# Thread: Friction on an incline

1. ## Friction on an incline

A loaded penguin sled weighing $80 \ \mbox{N}$ rests on a plane inclined at angle $\theta=20^{\circ}$ to the horizontal. Between the sled and the plane, the coefficient of static friction is $0.25$, and the coefficient of kinetic friction is $0.15$.
(a) What is the least magnitude of the force $\overrightarrow{F}$, parallel to the plane, that will prevent the sled from slippig down the plane?
(b) What is the minimum magnitude $F$ that will start the sled moving up the plane?
(c) What value of $F$ is required to move the sled up the plane at constant velocity?

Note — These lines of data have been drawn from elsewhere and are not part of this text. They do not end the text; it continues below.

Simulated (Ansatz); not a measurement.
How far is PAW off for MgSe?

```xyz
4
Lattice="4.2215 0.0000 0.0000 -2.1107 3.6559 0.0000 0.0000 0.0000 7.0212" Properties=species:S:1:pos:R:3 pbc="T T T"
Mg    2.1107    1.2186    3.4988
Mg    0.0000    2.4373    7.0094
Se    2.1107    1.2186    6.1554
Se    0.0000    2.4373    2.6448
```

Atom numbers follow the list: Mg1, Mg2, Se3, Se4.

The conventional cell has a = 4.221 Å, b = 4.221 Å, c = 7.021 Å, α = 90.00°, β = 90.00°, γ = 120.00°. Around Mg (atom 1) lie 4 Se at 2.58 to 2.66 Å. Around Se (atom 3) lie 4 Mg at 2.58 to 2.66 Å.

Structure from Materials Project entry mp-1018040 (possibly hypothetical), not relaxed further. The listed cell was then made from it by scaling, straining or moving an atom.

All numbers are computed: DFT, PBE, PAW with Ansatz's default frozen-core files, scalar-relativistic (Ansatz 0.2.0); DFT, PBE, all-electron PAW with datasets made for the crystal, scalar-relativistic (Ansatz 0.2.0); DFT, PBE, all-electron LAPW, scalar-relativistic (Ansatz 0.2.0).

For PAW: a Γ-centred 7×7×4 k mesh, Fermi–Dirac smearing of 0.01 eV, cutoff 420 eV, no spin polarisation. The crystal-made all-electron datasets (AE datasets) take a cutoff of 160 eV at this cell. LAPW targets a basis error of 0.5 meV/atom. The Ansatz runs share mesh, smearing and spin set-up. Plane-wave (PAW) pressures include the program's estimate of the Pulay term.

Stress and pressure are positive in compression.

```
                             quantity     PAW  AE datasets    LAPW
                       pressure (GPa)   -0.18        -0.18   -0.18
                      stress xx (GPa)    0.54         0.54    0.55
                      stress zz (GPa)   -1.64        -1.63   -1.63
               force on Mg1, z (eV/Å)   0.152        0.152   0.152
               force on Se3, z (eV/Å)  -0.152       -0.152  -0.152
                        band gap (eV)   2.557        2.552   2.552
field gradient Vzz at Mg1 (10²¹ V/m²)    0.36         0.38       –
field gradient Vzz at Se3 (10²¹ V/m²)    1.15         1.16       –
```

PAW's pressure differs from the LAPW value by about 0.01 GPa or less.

Thankyou... I'm having a hard time grasping the concept of static & kinetic friction.

2. Nobody? Can someone at least post their answers? Thanks

3. Don't know if it's too late but :

a) If you push the sled up the incline, then the force you're applying + the frictional force opposing the force down the plane must counteract the component of the force of gravity parallel to the incline, i.e.
$F_{g ||} = F_{a} + F_{fr}$

$80\cos20^{o} = F_{a} + \mu_{static}F_{N} \quad \quad \mbox{Be careful about which coefficient you're using.}$

$80\cos20^{o} = F_{a} + (0.25)(80\sin20^{o})$
etc.

b) Friction opposes motion so it must be in the opposite direction as it was in a. Since it is on the verge of moving, static friction has reached its maximum just as it is about to move. So:
$F_{a} = F_{g ||} + F_{fr}$

$F_{a} = 80\cos20^{o} + \mu_{static}F_{n}$

$F_{a} = 80\cos20^{o} + (0.25)(80\sin20^{o})$

c) Since it's moving at constant velocity up the incline, $F_{net} = 0$ (so the magnitudes of the opposing forces will be equal) and you will be using the coefficient of kinetic friction.
$F_{a} = F_{g ||} + F_{fr}$

$F_{a} = 80\cos20^{o} + \mu_{kinetic}F_{n}$

$F_{a} = 80\cos20^{o} + (0.15)(80\sin20^{o})$

Hope I didn't make any mistakes. Kind of rusty on the physics here.